Digimon Xros Wars LOVES leitmotifs, with several variations of different songs. There's several, but special mention goes to the Bagra Empire's theme, which has no less than seven versions of the theme played throughout the series.
Katekyo Hitman Reborn! has a number but most notable is Hibari's which is about the only piece in the show on the piano and means that you know from the beginning just how awesome he is.
Actually, each character has an epic theme song. The editors/writers just don't want to overuse them.
Sayonara, Zetsubou-Sensei has some good examples, too. Each of the girls (and Itoshiki-sensei), or to be more precise the personality quirks their entire characters are based around, has their own specific theme - stalking, trolling, being incredibly positive, being incredibly depressing, you name it, it has a theme song.
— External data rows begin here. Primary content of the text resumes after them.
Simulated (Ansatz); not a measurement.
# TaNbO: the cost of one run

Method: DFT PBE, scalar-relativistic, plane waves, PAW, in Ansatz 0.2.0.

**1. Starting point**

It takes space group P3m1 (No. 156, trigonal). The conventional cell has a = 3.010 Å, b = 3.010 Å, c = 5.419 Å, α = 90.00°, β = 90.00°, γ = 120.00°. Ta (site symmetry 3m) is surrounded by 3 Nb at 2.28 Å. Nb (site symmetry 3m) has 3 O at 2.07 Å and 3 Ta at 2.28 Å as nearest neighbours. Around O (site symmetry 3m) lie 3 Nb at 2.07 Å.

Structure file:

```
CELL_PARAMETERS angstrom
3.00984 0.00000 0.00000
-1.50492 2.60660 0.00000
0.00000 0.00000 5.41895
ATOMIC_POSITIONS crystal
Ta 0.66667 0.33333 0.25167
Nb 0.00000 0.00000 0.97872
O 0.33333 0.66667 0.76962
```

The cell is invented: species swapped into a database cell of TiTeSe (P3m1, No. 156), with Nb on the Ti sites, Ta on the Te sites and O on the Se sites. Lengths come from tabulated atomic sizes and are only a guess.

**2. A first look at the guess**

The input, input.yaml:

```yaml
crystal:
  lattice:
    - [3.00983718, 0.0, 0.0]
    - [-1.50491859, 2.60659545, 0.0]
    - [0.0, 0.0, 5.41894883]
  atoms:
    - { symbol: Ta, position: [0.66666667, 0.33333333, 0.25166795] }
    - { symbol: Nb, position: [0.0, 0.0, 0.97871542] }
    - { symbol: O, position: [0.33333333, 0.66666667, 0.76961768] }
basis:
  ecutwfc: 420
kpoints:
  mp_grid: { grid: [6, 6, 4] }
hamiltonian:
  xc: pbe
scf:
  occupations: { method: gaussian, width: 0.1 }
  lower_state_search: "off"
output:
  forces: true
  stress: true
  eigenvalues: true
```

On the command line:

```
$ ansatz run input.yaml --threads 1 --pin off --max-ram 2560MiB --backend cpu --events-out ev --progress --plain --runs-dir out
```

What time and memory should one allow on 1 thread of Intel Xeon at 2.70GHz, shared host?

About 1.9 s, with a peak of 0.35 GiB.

Minami-Ke does this often with Hosaka, usually resorting to a Harmonica version of Tchaikovsky's Serenade for Strings in C major during his many rambling monologues dedicated to his unrequited love for Haruka.
In Tsubasa Reservoir Chronicle the main group of characters each have their own themes—most notably Kurogane, Fay, and Syaoran all have seperate themes that are often played when they're fighting, at least in the first season. Kurogane's is "break the sword of justice," Fay's is "strange names," and then Syaoran's "a song of storm and fire" is probably the best known one. Even some arcs have their own set of background music and insert songs.
Haruhi Suzumiya has a few good examples, but the one used with the most consistency is definitely "Nagato's Confession," a cool, stoic electronic tune. "How Promising" is also used pretty often and usually means Haruhi's about to pull some harebrained scheme again.
Mobile Suit Gundam has some memorable, if trippy motifs (it was 1979, after all!) "The Gallant Char" sounds downright heroic compared to the typical Zeon themes, which had a psychedelic spooky aspect. Music associated with the crew and suits of White Base featured triumphant horns - when not in battle.
The AEUG's theme also features triumphant horns, and features heavily even in battle scenes, while the Titans and Axis had unique themes as well. Many of these themes were carried over into Gundam ZZ, as both were scored by Shigeaki Saegusa.
G Gundam made extensive use of themes for the main fighters, not to mention the themes used for the Shining and Bakunetsu God Fingers.
Gundam Wing has different themes for, among others, the five Gundam pilots, Relena, Wing Zero, the Mobile Dolls, and Treize. Heero's ("The Wings of a Boy Who Killed Adolesence") and Relena's ("Soft Hair, Clear Eyes") have several remixes, most famously the former's "Codename Heero Yuy" (the next episode preview theme), while Duo's ("Black Wind Inviting Death") and Quatre's ("Looking for Peace Hidden in the Corpse") never actually get used in the show and can only be heard on the soundtrack or in the SD Gundam G Generation video games.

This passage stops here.